1. My first contributions, regex:find
- Posted by DamienRoseBlack Oct 31, 2009
- 947 views
I sent this to the developers mailing list on sourceforge, but I'm not sure I have that set up right. There seems to be some disjuncture between my sourceforge email and my real one. So I'll post it here to make sure someone sees it:
So I've made my first contributions to the code, r2974 and r2975, which should have been one update, my mistake. This is the first contribution I've made to a real project, so I just wanted to explain what I did so someone could double check my work and make sure I haven't done anything wrong.
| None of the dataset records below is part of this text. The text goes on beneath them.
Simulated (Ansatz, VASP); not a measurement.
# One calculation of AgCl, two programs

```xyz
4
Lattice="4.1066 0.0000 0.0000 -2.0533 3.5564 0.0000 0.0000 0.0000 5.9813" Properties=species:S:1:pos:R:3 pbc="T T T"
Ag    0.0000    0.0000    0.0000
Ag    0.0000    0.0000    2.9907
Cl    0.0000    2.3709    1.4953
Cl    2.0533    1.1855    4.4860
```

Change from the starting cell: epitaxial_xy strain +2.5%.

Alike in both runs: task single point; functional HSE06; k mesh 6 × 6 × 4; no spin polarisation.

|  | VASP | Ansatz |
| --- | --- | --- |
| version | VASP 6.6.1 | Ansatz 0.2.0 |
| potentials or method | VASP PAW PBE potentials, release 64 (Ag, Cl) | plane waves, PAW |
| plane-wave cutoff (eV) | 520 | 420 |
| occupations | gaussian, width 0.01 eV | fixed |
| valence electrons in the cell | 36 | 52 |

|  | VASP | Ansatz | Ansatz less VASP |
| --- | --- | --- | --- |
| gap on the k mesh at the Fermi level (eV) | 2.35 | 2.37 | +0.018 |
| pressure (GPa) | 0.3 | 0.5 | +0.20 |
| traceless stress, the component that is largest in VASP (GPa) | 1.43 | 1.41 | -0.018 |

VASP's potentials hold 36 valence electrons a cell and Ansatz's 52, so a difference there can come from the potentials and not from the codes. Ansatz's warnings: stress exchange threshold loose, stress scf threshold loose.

re:find was still returning a 0 if you had too many named groups. We are sending a maximum to get_ovector_size of 90, which translates to problems at 30 named groups. This is because pcre_exec in pcre_exec.h return a 0 on success when offsetcount isn't big enough. To fix the return of a 0 and instead get the data for the offsets we did have room for I changed this code in be_pcre:exec_pcre()
211 if( rc <= 0 ) { free(ovector); return rc; } 212 213 // put the substrings into sequences 214 s = NewS1( rc ); 215 216 for( i = 1, j=0; i <= rc; i++ ) { 217 sub = NewS1( 2 ); 218 sub->base[1] = ovector[j++] + 1; 219 sub->base[2] = ovector[j] > 0 ? ovector[j] : 0; 220 j++; 221 s->base[i] = MAKE_SEQ( sub ); 222 }
to this code
214 if( rc < 0 ) { free(ovector); return rc; } 215 216 // put the substrings into sequences 217 s = NewS1( ovector_elements ); 218 219 for( i = 1, j=0; i <= ovector_elements; i++ ) { 220 sub = NewS1( 2 ); 221 sub->base[1] = ovector[j++] + 1; 222 sub->base[2] = ovector[j] > 0 ? ovector[j] : 0; 223 j++; 224 s->base[i] = MAKE_SEQ( sub ); 225 }
Where ovector_elements is ovector_size/3. To insure that ovector_size gets the right number sent to it so there aren't any problems I changed regex.e:find so that the 5th element sent to it is the maximum number of named groups that the user wishes to see data for. I then send that value (times 3, as needed) to get_ovector_size. Here is the new code:
276 public function find(regex re, sequence haystack, integer from=1, object options=DEFAULT, integer size=30) 277 if sequence(options) then options = or_all(options) end if 278 size = get_ovector_size(re, size*3) 279 280 return machine_func(M_PCRE_EXEC, { re, haystack, options, from, size }) 281 end function
hopefully I've followed all the conventions and haven't messed anything up. But if I have done something wrong, please let me know so I don't make the same mistake in the future.
Damien
2. Re: My first contributions, regex:find
- Posted by DamienRoseBlack Oct 31, 2009
- 894 views
my test show that the performance penalty of calling get_ovector_size every time as appose to being able to send in a hard value is about 2.5%-3%. Which is something I'll have to think on.